Lots of Strauss waltzes are free from operas - just search for recordings. and in the hands of other composers, the waltz can be a more serious ingredient, carrying the plot, with deep meaning - as in Eugene Onegin or Faust.

But this week's opera has the classic Viennese lighthearted, alcohol-fuelled waltz. Demanded by the mysterious Prince Orlofsky, it brings his drunken party of pretenders to their feet. Here's Welsh National Opera. And here, Vancouver Opera shows how to dance the steps!! We've visited this opera before - lots of detail and links to songs, on our blog post here.

Fledermaus is of course about more than a waltz. It's Strauss's best known operetta - indeed he was known for dances, not opera, before this. The French genius of comedy, Offenbach, reputedly told him, "You ought to write operettas, Herr Strauss." (Yes, we'll get to Offenbach on this tour of comedy and dance.) So he did.
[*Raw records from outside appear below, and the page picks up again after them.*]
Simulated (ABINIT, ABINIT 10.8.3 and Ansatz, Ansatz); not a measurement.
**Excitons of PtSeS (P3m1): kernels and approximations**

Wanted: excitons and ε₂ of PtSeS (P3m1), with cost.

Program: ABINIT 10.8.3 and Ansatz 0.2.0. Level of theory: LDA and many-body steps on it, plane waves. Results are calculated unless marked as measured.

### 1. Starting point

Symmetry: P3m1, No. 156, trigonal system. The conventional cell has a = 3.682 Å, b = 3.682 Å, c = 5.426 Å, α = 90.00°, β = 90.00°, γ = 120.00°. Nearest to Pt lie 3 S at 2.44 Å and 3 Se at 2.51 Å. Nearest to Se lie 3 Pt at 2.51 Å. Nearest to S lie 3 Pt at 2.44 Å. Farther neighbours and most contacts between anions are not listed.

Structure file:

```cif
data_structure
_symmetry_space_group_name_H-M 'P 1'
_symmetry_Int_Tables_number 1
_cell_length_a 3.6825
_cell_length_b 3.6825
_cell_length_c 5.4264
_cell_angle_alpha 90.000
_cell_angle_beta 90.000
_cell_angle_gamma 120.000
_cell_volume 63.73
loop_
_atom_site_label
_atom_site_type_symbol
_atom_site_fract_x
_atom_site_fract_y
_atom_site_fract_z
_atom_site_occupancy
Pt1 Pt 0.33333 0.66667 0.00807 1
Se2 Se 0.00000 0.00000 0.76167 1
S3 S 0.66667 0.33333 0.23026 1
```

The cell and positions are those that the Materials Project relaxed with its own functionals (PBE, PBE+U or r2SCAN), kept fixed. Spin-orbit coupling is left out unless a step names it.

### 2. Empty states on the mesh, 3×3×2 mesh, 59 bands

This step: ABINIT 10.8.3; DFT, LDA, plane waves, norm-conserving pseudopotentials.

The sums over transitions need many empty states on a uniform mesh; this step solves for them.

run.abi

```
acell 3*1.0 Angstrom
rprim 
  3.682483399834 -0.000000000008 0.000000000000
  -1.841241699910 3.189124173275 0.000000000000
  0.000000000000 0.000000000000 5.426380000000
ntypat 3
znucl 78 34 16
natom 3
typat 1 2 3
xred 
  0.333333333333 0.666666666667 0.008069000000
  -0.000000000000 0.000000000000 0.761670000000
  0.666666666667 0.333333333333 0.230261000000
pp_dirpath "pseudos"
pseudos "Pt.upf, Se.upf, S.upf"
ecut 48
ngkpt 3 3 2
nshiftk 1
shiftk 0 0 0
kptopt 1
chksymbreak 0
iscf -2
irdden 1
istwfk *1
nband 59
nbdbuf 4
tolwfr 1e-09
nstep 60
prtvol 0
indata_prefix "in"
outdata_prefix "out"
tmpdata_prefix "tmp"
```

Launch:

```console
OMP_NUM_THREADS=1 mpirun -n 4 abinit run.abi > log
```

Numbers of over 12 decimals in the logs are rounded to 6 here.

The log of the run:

The libretto was in fact originally written for Offenbach (by the successful Meilhac and Halévy), then adapted for Strauss. It's a full-on face, with mistaken identity, lots of wine and a trick ending - here's the plot solemnly recited - and some wonderful extracts of classic performances, including Edita Gruberova's Adele, with the famous laughing song. Vienna loved it - Strauss went on and write operetta after operetta over the next twenty-five years - but none nearly as successful. Here's the Wikipedia story. And reflect on this NYTimes piece on why Fledermaus is funny. It's not just a great answer to that question, but an insight (from 1986) into Otto Schenk's thinking about this opera and opera in general - he was the director of the performance we're watching - a year later (1987).

We're watching Brenda's copy, (thankyou Brenda) of the 1987 Munich production Bayerisches Staatsorchester, conducted by Carlos Kleiber. Review here. Pamela Coburn (at right) is Rosalinde, (a part Joan Sutherland loved - watch her here.)


Brigitte Fassbaender is that mysterious Prince, Janet Perry the maid Adele. Eberhard Wächter the befuddled husband, Eisenstein. Seen here with Fassbaender singing the superb aria declaring 'chacun à son goût'.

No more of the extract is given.